OUR beautiful Mountain Kingdom is one country which prides itself on following the Westminster model of parliamentary democracy and part of that package includes giving up power when the numbers no longer add up in parliament.
For all our talk about being a democracy, the part about giving up power has always been the hardest to follow.
When the-then Prime Minister Thomas Thabane prorogued parliament in 2014 to stave off a looming no confidence vote, it is highly unlikely that he ever envisaged a time when the roles would be reversed and he would be part of the opposition leading a spirited campaign to effect a change of government through the same no-confidence motion in 2017.
As we report elsewhere in this edition, the stakes are high as parliament reconvenes tomorrow after a lengthy break following its indefinite adjournment by National Assembly Speaker Ntlhoi Motsamai on 22 November, 2016. It was adjourned at a time when the opposition sought to move a ‘no confidence’ motion against Deputy Speaker Montsuoe Lethoba which was seen a dress rehearsal for the bigger no-confidence motion against the Prime Minister Pakalitha Mosisili-led seven party coalition government.
This week, the opposition comprising of the All Basotho Convention, Alliance for Democrats (AD), Basotho National Party (BNP) and Reformed Congress of Lesotho (RCL) parties vowed to press on with the no confidence motion.
We do not hold any brief for any side in this contest for political power and ours is to urge all the parties involved to play by the rules they agreed to abide by in adopting the Westminster model of democracy.
We cannot encourage cherry-picking of those parts politicians on any side prefer while ignoring those they find to be inconvenient. So if we are the parliamentary democracy that we say we are, then let the rules apply.
This is not rocket science: the rules are very clear that you rule when you have the numbers in parliament and you give up power when you lose those numbers.
So as parliament re-convenes, we urge the political players to allow the “hundred schools of thought to contend” peacefully in parliament and should the no confidence vote succeed then those in power should do the honourable thing and step down gracefully and peacefully.
We don’t think it necessary for fresh elections to be held which would certainly drain the already overburdened fiscus.
Apart from the expense, history has shown us that elections have never been the hoped for panacea to our political instability.
Coalition governments that are formed in the aftermath of elections have never had anything more than a fleeting two-year life-span before they collapse.
It was the case with the Dr Thabane-led administration and the same scenario is now playing out with the Dr Mosisili-led seven party coalition government.
What this therefore means is that in the event that the shoe is on the other foot and Dr Mosisili finds himself in the opposition, there are still no guarantees that he would remain long out in the cold as the current opposition could still unravel once it becomes the new government.
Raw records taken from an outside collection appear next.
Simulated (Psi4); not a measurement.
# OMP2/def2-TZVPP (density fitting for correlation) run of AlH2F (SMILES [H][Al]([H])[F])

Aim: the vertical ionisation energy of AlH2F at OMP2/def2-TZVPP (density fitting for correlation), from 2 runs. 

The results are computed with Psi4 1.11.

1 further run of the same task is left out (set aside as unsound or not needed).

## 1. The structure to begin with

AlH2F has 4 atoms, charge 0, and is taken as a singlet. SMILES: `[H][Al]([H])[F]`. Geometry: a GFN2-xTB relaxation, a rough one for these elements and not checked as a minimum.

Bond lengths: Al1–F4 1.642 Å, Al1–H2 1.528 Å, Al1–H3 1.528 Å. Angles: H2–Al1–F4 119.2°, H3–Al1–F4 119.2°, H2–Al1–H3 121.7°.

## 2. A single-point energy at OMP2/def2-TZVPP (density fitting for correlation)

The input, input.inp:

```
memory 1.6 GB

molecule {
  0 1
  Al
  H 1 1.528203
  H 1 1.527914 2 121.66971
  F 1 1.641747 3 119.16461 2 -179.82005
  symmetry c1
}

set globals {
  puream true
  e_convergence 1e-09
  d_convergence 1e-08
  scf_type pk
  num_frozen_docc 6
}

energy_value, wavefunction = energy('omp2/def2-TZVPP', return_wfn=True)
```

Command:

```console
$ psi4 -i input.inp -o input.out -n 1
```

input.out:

We have seen this happen and this could happen again.
And when such scenarios keep being played out with an alarming regularity, it surely stands to reason that holding elections every two years is a costly exercise in futility.
Rather, the game of numbers through no-confidence votes would be the better and more cost effective method of resolving governance issues.
Let us, therefore, be a parliamentary democracy in name and in practice. To our political leaders, we say, if the shoe fits then by all means, wear it.